The target architecture to build for can be specified via the configuration option
``-DAMReX_CUDA_ARCH=<target-architecture>``, where ``<target-architecture>`` can be either
the name of the NVIDIA GPU generation, i.e. ``Turing``, ``Volta``, ``Ampere``, ``...`` , or its
`compute capability <https://developer.nvidia.com/cuda-gpus>`_, i.e. ``10.0``, ``9.0``,  ``...`` .
For example, on Cori GPUs you can specify the architecture as follows:

.. highlight:: console

::

   cmake [options] -DAMReX_GPU_BACKEND=CUDA -DAMReX_CUDA_ARCH=Volta /path/to/amrex/source


If no architecture is specified, CMake will default to the architecture defined in the
*environment variable* ``AMREX_CUDA_ARCH`` (note: all caps).
If the latter is not defined, CMake will try to determine which GPU architecture is supported by the system.
If more than one is found, CMake will build for all of them.
If autodetection fails, a list of "common" architectures is assumed.
`Multiple CUDA architectures <https://cmake.org/cmake/help/latest/module/FindCUDA.html#commands>`__ can also be set manually as semicolon-separated list, e.g. ``-DAMReX_CUDA_ARCH=7.0;8.0``.
Building for multiple CUDA architectures will generally result in a larger library and longer build times.

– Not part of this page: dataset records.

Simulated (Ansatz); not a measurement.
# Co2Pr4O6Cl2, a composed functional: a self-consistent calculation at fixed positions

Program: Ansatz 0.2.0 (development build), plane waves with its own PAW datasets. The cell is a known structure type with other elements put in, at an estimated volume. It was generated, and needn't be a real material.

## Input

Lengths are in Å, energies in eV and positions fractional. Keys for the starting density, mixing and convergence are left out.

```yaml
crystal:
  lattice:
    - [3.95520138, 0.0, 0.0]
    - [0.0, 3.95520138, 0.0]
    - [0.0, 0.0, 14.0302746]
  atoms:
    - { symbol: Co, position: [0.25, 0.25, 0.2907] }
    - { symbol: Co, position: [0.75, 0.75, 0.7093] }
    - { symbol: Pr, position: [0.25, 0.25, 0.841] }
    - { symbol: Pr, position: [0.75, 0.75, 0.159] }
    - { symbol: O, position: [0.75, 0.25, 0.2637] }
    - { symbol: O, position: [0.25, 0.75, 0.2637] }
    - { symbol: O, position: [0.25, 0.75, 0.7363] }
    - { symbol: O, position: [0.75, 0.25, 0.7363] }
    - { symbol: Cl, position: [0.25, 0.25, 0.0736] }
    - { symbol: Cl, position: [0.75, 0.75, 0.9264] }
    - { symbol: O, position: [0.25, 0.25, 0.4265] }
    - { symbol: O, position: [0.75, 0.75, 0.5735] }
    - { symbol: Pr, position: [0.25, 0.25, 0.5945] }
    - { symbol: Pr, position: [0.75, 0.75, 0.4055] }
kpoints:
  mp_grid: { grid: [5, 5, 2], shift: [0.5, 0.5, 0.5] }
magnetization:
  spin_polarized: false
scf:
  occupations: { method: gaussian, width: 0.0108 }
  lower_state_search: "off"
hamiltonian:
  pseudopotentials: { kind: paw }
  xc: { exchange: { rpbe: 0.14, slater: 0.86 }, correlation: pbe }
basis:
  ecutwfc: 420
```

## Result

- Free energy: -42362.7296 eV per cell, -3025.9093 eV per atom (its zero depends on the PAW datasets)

**Note that AMReX supports NVIDIA GPU architectures with compute capability 6.0 or higher and
CUDA Toolkit version 11.0 or higher.**

In order to import the CUDA-enabled AMReX library into your CMake project, you need to include
the following code into the appropriate CMakeLists.txt file:

.. highlight:: console

::

   # Find CUDA-enabled AMReX installation
   find_package(AMReX REQUIRED CUDA)


If instead of using an external installation of AMReX you prefer to include AMReX as a subproject
in your CMake setup, we strongly encourage you to use the ``AMReX_SetupCUDA`` module as shown below
if the CMake version is less than 3.20:

.. highlight:: console

::

   # Enable CUDA in your CMake project
   enable_language(CUDA)

   # Include the AMReX-provided CUDA setup module -- OBSOLETE with CMake >= 3.20
   if(CMAKE_VERSION VERSION_LESS 3.20)
       include(AMReX_SetupCUDA)
   endif()

   # Include AMReX source directory ONLY AFTER the two steps above
   add_subdirectory(/path/to/amrex/source/dir)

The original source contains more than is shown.